As viewers move away from traditional linear TV toward streaming services, including those with advertising models, the ad dollars are slowly following them. The industry sees connected TVs, or CTVs, one of the main viewing platforms for over-the-top services, as providing a similar viewing experience to linear TV. The increase in CTV ad revenue and the newness of the market have encouraged many advertising technology vendors to follow the opportunity. By 2023, Kagan forecasts that CTV advertising technology vendors will reach a revenue of $1.9 billion, a sixfold increase from $283.2 million in 2018.

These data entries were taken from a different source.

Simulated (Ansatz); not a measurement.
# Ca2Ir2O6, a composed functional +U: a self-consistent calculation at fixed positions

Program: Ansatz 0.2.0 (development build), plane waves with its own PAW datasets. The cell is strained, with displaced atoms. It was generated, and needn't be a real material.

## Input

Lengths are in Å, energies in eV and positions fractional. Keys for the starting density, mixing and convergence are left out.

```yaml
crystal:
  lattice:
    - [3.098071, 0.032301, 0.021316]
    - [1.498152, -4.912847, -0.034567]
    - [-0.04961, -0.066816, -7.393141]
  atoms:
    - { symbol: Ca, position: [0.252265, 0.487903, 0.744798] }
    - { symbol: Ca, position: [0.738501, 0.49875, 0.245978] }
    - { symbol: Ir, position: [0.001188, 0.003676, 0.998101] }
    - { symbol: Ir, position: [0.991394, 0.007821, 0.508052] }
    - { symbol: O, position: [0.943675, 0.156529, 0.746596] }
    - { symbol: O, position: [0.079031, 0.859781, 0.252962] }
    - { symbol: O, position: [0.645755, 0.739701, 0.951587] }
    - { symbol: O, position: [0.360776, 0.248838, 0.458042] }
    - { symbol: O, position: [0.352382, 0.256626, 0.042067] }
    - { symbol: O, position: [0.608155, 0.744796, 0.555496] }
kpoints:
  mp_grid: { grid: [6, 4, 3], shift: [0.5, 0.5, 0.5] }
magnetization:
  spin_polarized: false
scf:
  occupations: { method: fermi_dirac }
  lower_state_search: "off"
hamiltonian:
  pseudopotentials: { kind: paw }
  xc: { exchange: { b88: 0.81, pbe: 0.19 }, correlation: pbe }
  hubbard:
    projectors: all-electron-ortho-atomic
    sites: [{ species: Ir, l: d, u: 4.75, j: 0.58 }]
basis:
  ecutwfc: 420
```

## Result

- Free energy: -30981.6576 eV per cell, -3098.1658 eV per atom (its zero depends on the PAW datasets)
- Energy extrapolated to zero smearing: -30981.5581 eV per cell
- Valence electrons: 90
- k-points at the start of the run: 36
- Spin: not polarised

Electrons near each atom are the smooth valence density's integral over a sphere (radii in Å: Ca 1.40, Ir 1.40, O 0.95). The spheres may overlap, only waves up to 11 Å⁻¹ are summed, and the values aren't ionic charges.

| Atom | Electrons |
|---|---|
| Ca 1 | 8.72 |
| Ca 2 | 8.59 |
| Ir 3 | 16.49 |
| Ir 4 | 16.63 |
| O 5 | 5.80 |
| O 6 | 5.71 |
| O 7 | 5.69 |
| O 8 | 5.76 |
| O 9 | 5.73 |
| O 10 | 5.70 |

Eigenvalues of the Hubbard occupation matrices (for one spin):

Connected TV advertising has become an increasingly important segment of the ad industry in 2019 with continued growth projected in the future. While Demand for connected TV, or CTV, advertising propels growth expansion for ad tech vendors, all is not rosy in CTV advertising. The following issues could hold it back which in turn impacts the ad tech vendors:
- Greater demand than supply for CTV ad inventory and the ability to target viewers are both reflected in the higher costs per mile, or CPMs, for CTV as compared to linear TV. These higher prices may limit TV advertising dollars from moving to CTV because — even though some of the TV advertising is wasted on viewers who will not be interested — it can still be more cost-effective than reaching only a targeted audience. Just because audience targeting is possible does not mean it is always the best way to spend advertising money.
- The industry lacks a common measurement system and currency. Each CTV viewing device has its own ID format with multiple manufacturer ecosystems as compared to digital with only a few important desktop browsers and two ecosystems in mobile. Correlating data across the CTV systems, finding viewers and frequency capping are all more difficult.
- Planning and buying across TV and CTV are very complex. CTV ad inventory is available from many sellers including the content providers themselves as well as the platforms or ad-based video-on-demand, or AVOD, services to which they license content, at least in North America. In some cases, the larger device platforms are demanding a share of ad inventory from programmers/content providers in exchange for keeping their app on the platform. Each can monetize its portion of inventory as it chooses. Fragmentation may not be as much of an issue in other countries, where a few media sales houses control a large portion of the inventory.